Part of the problem is that Lost's metaphysics were never terribly interesting to begin with. The questions boiled down to basically this:

Jack: Everything can be explained by science.
John: No it can't.

So perhaps that set the writers up (probably to their relief) for an either-or type ending. Mysticism beat out science, as usual for broadcast TV, and mysticism by definition can't be explained. White light, music, menorah, Buddha, stained glass, done! Thank God!
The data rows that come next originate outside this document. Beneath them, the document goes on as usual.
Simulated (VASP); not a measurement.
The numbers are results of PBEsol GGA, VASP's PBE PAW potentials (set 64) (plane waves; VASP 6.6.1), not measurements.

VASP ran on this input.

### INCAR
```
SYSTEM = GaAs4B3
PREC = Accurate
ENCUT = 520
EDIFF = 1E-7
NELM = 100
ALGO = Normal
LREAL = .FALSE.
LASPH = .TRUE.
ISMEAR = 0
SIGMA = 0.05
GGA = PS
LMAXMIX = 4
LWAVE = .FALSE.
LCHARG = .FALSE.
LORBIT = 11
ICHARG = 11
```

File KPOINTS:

In contrast (notice the comparative transition, an oldie but a goodie), Dostoevsky is steeped in a very specific Christian tradition, which he employs to ask very specific questions about human nature, ethics, and the existence and nature of God. Equally important, the different positions are not embodied by separate characters, but present to greater or lesser degrees in every main character. Yes, Ivan is "the intellectual," but I'd argue he's the most spiritual of the bunch, because he really wrestles with the questions of faith, to the point of giving himself brain fever. So while there is no shortage of metaphysical debate in BK--in fact, that's what this book is, a dramatized debate--the different positions tend to overlap, often even entailing rather than negating each other.

So how does Dostoevsky end BK? I mentioned last time how impressed I was (if a tiny bit impatient) with Dmitri's trial. This strategy lets Dostoevsky tie up the threads of the story, but at the same time--and this is really important for a successful novel, I believe--pull some of them loose again. The debate between the prosecution and the defense--you're misusing psychology! No, you are! You're writing a romance! No, you are!--is an argument about the coherence and plausibility of the novel itself. Like I said, Dostoevsky has a ton of confidence in his novel, otherwise he wouldn't dare do this. But we should all have such confidence, and / or fake it if we don't. Too bad the Lost writers didn't seem to have that confidence in themselves or us. I know trials are a cliche of movies and television by now, so maybe an ending with a trial would not have worked. Still, what about putting Jack on trial with John as the prosecutor? Jack is the one who's always trying to save people, and beating himself up when he fails--so the trial would be about his own tormented psyche, and the limits of his loyalty to science. Just for instance.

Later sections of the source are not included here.